Logo link to homepage

Report on Mauna Loa (United States) — 23 November-29 November 2022


Mauna Loa

Smithsonian Institution / US Geological Survey
Weekly Volcanic Activity Report, 23 November-29 November 2022
Managing Editor: Sally Sennert.

Please cite this report as:

Global Volcanism Program, 2022. Report on Mauna Loa (United States) (Sennert, S, ed.). Weekly Volcanic Activity Report, 23 November-29 November 2022. Smithsonian Institution and US Geological Survey.

Weekly Report (23 November-29 November 2022)

Mauna Loa

United States

19.475°N, 155.608°W; summit elev. 4170 m

All times are local (unless otherwise noted)


An eruption at Mauna Loa began at about 2330 on 27 November in Moku‘aweoweo, the summit caldera, prompting HVO to raise the Aviation Color Code to Red (the highest level on a four-color scale) and the Volcano Alert Level to Warning (the highest level on a four-level scale). A thermal anomaly and a plume of sulfur dioxide gas were identified in satellite images at the onset of the eruption, according to NOAA’s National Environmental Satellite, Data, and Information Service (NESDIS). Hawai‘i Volcanoes National Park closed the summit area to visitors. Lava erupted from a fissure in the caldera and by 0127 on 28 November lava had overflowed the caldera walls. During an overflight at about 0630 scientists confirmed that the eruption had moved from the summit to the Northeast Rift Zone, where three fissures opened at a high elevation. The fissures fed several lava flows that traveled N and NE; the flows were active in the “saddle” area between Mauna Loa and Mauna Kea and were not threatening any populated areas. Lava fountains along the fissures were as tall as 30-60 m, though most were only a few meters tall. Lava flows from fissures 1 and 2 traveled downslope and stalled about 18 km from the Saddle Road; the two fissures were inactive by 1330. Sulfur dioxide emissions were approximately 250,000 tonnes per day.

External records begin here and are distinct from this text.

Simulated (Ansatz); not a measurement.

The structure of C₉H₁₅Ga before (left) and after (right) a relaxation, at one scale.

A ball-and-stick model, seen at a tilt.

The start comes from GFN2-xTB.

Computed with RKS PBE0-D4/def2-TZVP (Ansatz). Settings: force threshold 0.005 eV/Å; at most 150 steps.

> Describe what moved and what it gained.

Fissure 3, at the lowest elevation of the NE fissures, issued the longest lava flows. Lava flows crossed the Mauna Loa Weather Observatory Road at about 2000 on 28 November; by 0700 on 29 November the flow front was about 10 km from the Saddle Road. Lava fountains at Fissure 3 were 25 m high in the morning on 29 November but had grown to 40-50 m tall in the afternoon. Fissure 4, downslope of Fissure 3, opened at about 1930 and produced lava fountains that rose 5-10 m high. There was no activity in the summit caldera, nor along the Southwest Rift Zone. Gas plumes from the activity drifted N.

Geological Summary. Massive Mauna Loa is a basaltic shield volcano that rises almost 9 km from the ocean floor to form the world's largest Holocene volcano. Flank eruptions typically occur from the lengthy NE and SW rift zones, and from the Moku'aweoweo summit is caldera, which is within an older and larger 6 x 8 km caldera. Two of the youngest large debris avalanches documented in Hawaii traveled nearly 100 km from Mauna Loa; the second of the Alika avalanches was emplaced about 105,000 years ago (Moore et al., 1989). Almost 90% of the surface of the volcano is covered by lavas less than 4,000 years old (Lockwood and Lipman, 1987). Beginning about 1,500 years ago, a series of voluminous overflows from a summit lava lake covered about 25% of the volcano's surface. Over the last 750 years, from shortly after the formation of Moku'aweoweo caldera until the present, an additional 25% of the volcano has been covered with lava flows, mainly from summit and NW rift zone vents.